KUALA LUMPUR: Bintai Kinden Corporation Bhd has proposed a regularisation plan to restructure its operations, thus strengthening its financial position and securing future growth trajectory.
The company said the plan, which is subject to Bursa Malaysia and shareholders' approval at the upcoming extraordinary general meeting (EGM), is a pivotal step in its strategy to uplift its Practice Note 17 (PN17) status and ensure long-term sustainability.
A key component is the proposed diversification into the construction sector, which will complement its core mechanical and engineering (M&E) engineering business.

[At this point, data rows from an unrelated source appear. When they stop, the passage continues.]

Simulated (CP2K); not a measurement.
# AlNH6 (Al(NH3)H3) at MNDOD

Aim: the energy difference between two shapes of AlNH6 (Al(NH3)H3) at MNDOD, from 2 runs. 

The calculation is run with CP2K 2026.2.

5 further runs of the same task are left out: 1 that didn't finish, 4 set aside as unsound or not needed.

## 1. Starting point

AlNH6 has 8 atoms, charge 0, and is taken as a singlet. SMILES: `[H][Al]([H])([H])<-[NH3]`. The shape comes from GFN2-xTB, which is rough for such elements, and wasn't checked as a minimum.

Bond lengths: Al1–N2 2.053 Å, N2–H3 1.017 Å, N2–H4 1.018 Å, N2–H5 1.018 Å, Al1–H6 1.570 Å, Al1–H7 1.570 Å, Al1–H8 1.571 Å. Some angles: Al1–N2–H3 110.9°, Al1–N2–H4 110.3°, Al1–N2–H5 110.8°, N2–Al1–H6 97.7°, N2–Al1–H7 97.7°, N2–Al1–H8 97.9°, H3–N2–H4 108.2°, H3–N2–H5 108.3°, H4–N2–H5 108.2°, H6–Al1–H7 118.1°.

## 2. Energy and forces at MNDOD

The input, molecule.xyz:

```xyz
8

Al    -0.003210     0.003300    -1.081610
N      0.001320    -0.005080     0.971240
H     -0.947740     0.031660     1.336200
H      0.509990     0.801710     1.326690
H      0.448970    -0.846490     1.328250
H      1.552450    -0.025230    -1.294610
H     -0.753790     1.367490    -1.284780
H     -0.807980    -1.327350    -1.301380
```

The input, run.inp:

Bintai Kinden said the diversification will enable it to tap into growing opportunities within Malaysia's construction industry.
The plan also includes a proposed share capital reduction that will cancel up to RM160 million of issued share capital to eliminate accumulated losses and strengthen the company's capital base.
Bintai Kinden also plans a private placement of 244 million new shares, or 20 per cent of total issued shares, to raise up to RM19.5 million for improving working capital and balance sheet.
Additionally, the company proposed granting an option to its managing director and chief executive officer Datuk Tay Chor Han to subscribe for up to 146.4 million new shares, which is 10 per cent of the enlarged total shares after the placement.
The company is also introducing an employees' share option scheme (ESOS) for up to 15 per cent of total issued shares to incentivise and retain key personnel for its turnaround strategy.
Tay said the company is excited about the prospects that lie ahead, especially as it implements its proposed regularisation plan.
He added that this plan is not only a pathway to financial stability but also a strategic move to capitalise on the booming construction sector.
"The value of work done in the construction sector reached RM38.9 billion in the second quarter of 2024, with a 20.2 per cent growth rate, driven by civil engineering and residential building projects.
"We are well-positioned to benefit from this momentum through our diversification into construction, which we expect will significantly boost our revenue and contribute to more than 25 per cent of our profits in the near future."
He added that Bintai Kinden's focus on both the engineering and construction sectors aligns perfectly with the robust growth in civil engineering and residential buildings, which saw increases of 25.2 per cent and 19.7 per cent respectively.
With the regularisation plan and a strong market outlook, Tay said the company is confident in delivering sustainable growth and creating long-term value for its shareholders.
Bintai Kinden has restructured the banking facilities extended to its group of companies and has effectively rescheduled the majority of its debt obligations to creditors.
As a result, the company said it is now in a strong financial position, which is expected to further improve upon the approval of the regularisation plan.
The company expects to submit its proposed regularisation plan to Bursa for approval within a month.